Comment 8     The owners maintained that it was not erroneous to classify routine maintenance
              and repairs as capital improvements under the IRS code. According to the IRS
              Publication 535, Business Expenses, usually the investment in the business asset
              that adds value to it, lengthens the time to use it, or adapts it to a different use
              would be a capital improvement. The routine maintenance and repairs; therefore,
              usually should not be capital improvements.

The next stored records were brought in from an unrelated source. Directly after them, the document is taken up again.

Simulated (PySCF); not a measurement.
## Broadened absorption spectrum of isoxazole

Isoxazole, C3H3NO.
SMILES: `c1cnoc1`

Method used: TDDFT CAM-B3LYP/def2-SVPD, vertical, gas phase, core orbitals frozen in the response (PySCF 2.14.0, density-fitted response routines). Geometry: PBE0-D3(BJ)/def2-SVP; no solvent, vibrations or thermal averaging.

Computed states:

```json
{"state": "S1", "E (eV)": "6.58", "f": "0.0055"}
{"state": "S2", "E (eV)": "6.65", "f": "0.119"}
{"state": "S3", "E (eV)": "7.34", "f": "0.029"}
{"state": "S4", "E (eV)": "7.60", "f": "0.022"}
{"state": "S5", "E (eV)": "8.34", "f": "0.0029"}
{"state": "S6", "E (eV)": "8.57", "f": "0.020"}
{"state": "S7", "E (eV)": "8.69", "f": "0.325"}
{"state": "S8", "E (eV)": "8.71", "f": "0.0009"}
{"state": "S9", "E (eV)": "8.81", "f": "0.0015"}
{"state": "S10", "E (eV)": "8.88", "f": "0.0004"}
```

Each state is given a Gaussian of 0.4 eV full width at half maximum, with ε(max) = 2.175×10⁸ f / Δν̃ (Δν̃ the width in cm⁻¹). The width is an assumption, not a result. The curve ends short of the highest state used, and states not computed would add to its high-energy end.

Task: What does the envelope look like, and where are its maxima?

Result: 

Comment 9     The owners agreed to review their books and records for 2006 and make the
              adjustment entries if needed. The owners did not address other inadequate
              expenses such as payroll which still incurred as of June 30, 2008, our ending audit
              period. We revised a statement regarding the disclosure of the transfers in the
              financial records.

Comment 10 The owners claimed that some of the tenant security deposits were inadvertently
           misclassified into projects’ operating accounts, and they were not sure whether
           they had misclassified tenant security deposits from the previous owners. We
           disagree with the claim that the owners inadvertently misclassified some of the
           tenant security deposits into the projects’ operating accounts because the tenant
           security deposit bank statements as of December 31, 2008, that the owners
           provided as attachments showed that they deposited and refunded the tenant
           security deposit funds out of the projects’ operating bank accounts. Further, the
           2007 audited financial statements clearly disclosed that the owners classified
           tenant security deposits obtained from the previous partners as owners’
           contributions.

Comment 11 The owners claimed that they are not responsible for late submission of the annual
           audited financial statements because they had no control over their independent
           auditors. The owners’ regulatory agreements with HUD and HUD regulations
           specified that it was the owners’ responsibility to submit the annual audited
           financial statements within 90 days following the end of each fiscal year.

Comment 12 The owners claimed that they did not transfer the management agent but
           subcontracted the management of the projects to their related entity. The owners
           did not inform and obtain HUD’s approval to transfer or subcontract the
           management of the projects.